And yet we see it play out everyday, they aren’t that much happier than those who have less. So how can you spend your money to maximize happiness?

10 Useful tips for financial happiness

Here are some timeless tips that I’ve learned over 8 years as a professional financial adviser, which should help you to achieve financial happiness:

1. Always hold a least six months’ expenditure in an accessible account

– so you are never forced to liquidate “risky” investments when they are experiencing a temporary fall in value.

2. Save at least 20 per cent of your income each year and start early

– a little over a long time is easier than a lot over a short time. Stash your bonus or other allowances if possible.

3. Liquidate debt as quickly as possible

– interest costs are at historic lows but they still, in effect, represent negative returns. Use current low rates to enable you to repay your debts as quickly as possible.

4. Spend less than you (or your portfolio) earn

– no matter how much you make, if you spend all of it (or more) you’ll definitely be unhappy.

5. Risk and reward are related

– there are no low-risk, high-return investments.

6. Price volatility is not the same as risk

– liquid investments fluctuate in value, based on supply and demand. In general terms stock markets are falling one third of the time, recovering one third of the time and breaking new heights for the remainder. Don’t turn a transitory fall in value into a permanent loss of capital by bailing out when the market looks bleakly.

7. Filter the News

– next time you hear huge sums wiped off share values remember that eventually there will be huge sums added to share values.

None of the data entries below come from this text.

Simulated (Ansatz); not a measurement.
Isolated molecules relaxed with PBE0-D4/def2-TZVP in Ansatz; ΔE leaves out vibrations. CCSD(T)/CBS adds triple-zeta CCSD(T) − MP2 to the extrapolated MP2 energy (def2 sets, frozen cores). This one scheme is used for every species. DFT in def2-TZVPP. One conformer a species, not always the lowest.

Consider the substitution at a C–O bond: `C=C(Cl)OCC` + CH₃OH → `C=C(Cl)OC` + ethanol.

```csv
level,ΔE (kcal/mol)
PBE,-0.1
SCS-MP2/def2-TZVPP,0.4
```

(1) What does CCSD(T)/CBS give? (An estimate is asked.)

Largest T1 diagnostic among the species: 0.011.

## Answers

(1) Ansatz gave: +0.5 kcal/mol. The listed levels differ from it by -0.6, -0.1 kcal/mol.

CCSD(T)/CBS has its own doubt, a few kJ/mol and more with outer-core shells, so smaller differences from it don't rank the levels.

8. Put your faith in business

– owning a part share in world class companies like Apple or local companies like Grace and NCB is likely to provide the highest inflation adjusted returns over twenty years or more, compared with low or negative real returns from fixed income or cash deposits.

9. Keep it simple

– if you don’t understand something and you are not comfortable with what is explained then don’t do it. If something needs a 20-page explanation booklet then it’s probably far too complex for most people to understand.

10. Remember all the tips

– The last tip is to remember all the tips and make them a part of your daily life. Then and only then will you be able to find financial happiness.